Training logistic regression
Training a logistic regression classifier involves discovering suitable values for the parameters — \( \vw \) and \( b \).
The parameters are optimized for maximizing the likelihood of observed data — the training set — by (maximum likelihood estimation) (MLE).
Suppose \( \labeledset = \set{(\vx_1, y_1), \ldots, (\vx_\nlabeled, y_\nlabeled)} \) denotes the training set consisting of \( \nlabeled \) training instances.
Assume that \( y_\nlabeledsmall = 1 \) if \( \vx_\nlabeledsmall \) belongs to the class \( C_1 \), and zero if it belongs to the class \( C_2 \).
The likelihood in the case of logistic regression is
$$ P(\labeledset|\vw) = \prod_{\nlabeledsmall=1}^\nlabeled P(C_1|\vx_\nlabeledsmall)^{y_\nlabeledsmall} \left(1 - P(C_1|\vx_\nlabeledsmall)\right)^{1 - y_\nlabeledsmall} $$
Note that the term \(P(C_1|\vx_\nlabeledsmall)^{y_\nlabeledsmall} \) is activated if the instance \( \vx_\nlabeledsmall \) belongs to the class \( C_1 \), since \(y_\nlabeledsmall = 1 \) in that case.
The latter term \( \left(1 - P(C_1|\vx_\nlabeledsmall)\right)^{1 - y_\nlabeledsmall} \) is activated when the training instance \( \vx_\nlabeledsmall \) belongs to the class \(C_2\), since \(y_\nlabeledsmall = 0 \) in that case.
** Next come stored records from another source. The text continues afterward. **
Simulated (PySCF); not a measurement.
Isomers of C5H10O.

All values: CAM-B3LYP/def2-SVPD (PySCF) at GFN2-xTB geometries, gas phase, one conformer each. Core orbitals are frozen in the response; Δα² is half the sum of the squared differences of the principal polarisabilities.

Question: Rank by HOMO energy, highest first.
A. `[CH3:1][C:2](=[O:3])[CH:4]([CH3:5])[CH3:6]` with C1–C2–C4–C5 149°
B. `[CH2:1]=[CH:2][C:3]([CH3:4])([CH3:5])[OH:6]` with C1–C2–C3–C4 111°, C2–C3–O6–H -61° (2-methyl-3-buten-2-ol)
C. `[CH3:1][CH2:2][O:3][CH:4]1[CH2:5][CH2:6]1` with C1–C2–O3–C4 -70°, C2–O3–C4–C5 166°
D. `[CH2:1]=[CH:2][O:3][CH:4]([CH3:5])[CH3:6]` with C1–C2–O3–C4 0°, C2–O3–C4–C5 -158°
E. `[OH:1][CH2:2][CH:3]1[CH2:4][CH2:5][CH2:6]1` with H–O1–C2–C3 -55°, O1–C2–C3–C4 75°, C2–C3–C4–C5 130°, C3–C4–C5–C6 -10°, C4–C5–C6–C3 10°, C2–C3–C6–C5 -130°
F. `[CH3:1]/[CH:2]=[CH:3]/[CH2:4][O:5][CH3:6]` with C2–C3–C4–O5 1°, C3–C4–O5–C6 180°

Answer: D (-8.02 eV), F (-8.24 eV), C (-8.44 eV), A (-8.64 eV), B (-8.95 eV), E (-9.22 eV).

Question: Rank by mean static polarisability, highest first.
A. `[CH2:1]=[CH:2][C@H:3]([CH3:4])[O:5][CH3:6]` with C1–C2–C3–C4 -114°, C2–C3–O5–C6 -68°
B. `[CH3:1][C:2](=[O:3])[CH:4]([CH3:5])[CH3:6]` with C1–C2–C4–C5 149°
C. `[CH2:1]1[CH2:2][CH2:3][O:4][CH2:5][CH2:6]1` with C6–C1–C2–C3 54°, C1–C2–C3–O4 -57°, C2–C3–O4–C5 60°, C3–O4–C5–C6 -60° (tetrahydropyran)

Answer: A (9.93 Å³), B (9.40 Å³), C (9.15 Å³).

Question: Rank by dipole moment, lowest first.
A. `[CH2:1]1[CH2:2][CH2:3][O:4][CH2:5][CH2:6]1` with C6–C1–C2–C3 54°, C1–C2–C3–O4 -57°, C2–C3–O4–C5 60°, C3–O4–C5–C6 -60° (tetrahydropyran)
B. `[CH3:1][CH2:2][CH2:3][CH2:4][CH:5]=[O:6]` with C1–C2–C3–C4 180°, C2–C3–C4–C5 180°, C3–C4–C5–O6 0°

With the likelihood function defined this way, the training proceeds by MLE using popular optimization approaches.
Particularly in the case of logisitc regression, there is no closed-form solution to the MLE optimization problem.
Hence, iterative approaches such as minibatch stochastic gradient descent may be used.